Faculty Honored for Research on Minority Student Test Score Gaps
By Robert Polner
In an era of “No Child Left Behind,” one trend stood out for a trio of NYU scholars – persistent race gaps in students’ test scores. They wondered how much individual schools can do to reduce the achievement disparities, or how they can do better by their non-white students. Professors Leanna Stiefel, Amy Ellen Schwartz, and Ingrid Gould Ellen distilled their evidence in a recently published article in the Journal of Policy Analysis and Management, entitled “Disentangling the Racial Test Score Gap: Proving the Evidence in a Large Urban School District.” And on Feb. 7 the article won the first annual L. Douglas Wilder Award for Scholarship in Social Equity and Public Policy.
The Standing Panel on Social Equity of the Washington, D.C.-based National Academy of Public Administration (NAPA), a 40-year-old organization of graduate schools, honored the article at the Social Equity Leadership Conference at Arizona State University. The judges termed the work a substantial contribution to social equity, selecting it from a field of 15 manuscripts.
In their study, the professors measured the size and distribution of the racial and ethnic gaps in performance in New York City’s elementary and middle schools. The data allowed them to explore, more thoroughly than previous researchers, the role of many factors at the school and classroom level in shaping racial disparities. They were able to explain variations within and between schools, using a complete census of students.

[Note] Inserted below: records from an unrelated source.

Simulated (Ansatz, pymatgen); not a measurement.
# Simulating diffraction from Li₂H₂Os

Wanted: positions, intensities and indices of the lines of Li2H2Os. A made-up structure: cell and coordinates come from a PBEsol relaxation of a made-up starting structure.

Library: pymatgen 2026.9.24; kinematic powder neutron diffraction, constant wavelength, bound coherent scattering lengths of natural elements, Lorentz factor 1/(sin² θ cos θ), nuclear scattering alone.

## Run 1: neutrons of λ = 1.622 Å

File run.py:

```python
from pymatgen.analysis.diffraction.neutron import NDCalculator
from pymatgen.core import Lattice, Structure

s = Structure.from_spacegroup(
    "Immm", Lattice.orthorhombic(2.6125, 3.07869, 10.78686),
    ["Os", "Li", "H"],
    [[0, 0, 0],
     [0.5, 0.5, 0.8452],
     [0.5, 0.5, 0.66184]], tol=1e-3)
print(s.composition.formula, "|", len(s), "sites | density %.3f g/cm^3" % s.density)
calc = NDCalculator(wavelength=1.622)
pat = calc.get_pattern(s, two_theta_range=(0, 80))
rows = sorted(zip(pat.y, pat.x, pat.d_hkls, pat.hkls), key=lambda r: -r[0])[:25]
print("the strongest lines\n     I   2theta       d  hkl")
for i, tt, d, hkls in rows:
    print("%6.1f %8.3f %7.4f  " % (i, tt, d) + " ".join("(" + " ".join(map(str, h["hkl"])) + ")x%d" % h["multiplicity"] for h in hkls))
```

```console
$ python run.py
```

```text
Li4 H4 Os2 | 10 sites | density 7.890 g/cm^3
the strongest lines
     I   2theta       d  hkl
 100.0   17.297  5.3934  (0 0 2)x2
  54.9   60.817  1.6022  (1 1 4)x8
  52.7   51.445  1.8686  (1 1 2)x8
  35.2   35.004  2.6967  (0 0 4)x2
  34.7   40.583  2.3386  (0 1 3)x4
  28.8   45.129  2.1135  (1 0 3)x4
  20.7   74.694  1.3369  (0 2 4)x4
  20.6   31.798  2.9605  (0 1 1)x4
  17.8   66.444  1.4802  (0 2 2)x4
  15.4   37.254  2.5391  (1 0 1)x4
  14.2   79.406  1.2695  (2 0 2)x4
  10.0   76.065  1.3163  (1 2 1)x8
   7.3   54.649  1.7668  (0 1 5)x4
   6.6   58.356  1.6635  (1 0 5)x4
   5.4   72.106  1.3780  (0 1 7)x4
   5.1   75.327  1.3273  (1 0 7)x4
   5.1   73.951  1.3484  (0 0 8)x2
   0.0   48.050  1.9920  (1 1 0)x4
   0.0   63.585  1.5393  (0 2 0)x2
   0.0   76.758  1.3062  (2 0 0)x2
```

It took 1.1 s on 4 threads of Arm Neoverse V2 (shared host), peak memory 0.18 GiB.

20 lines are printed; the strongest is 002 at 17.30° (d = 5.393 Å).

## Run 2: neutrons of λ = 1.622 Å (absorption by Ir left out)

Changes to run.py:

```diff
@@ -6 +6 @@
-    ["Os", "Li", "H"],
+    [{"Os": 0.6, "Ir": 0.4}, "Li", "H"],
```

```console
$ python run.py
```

The researchers complemented their analyses of the black/white test score gaps— standard in the research literature— with a wider focus that also compared whites with Hispanics and Asians. Stiefel, Schwartz, and Ellen teach at the Wagner Graduate School of Public Service, while Schwartz, who also teaches at Steinhardt, directs the Institute for Education and Social Policy, a partnership of Wagner and Steinhardt.
In the end, they found that inequities in classroom resources within schools play little role in producing the test score gaps. Differences in student characteristics, such as poverty, appeared to play some role, as did school-wide characteristics, suggesting that school size matters and small schools may be helpful. “In addition, the trade-off between the size and experience of the teaching staff in urban schools may carry unintended consequences for within-school race gaps,” they added.
The research does not point to a simple solution to the race test score gaps and does not indicate that schools can do the job alone.
“More research and experimentation is clearly needed to understand how and why scores on standardized tests and improvements in those scores continue to differ significantly for students of different races in the same schools and even the same classrooms,” they write. “Perhaps, as some have suggested, teachers have systemically different expectations about minority and white students and treat them differently in turn. Or perhaps meaningful reductions ultimately call for strategies that are beyond the scope of schools and school policies.”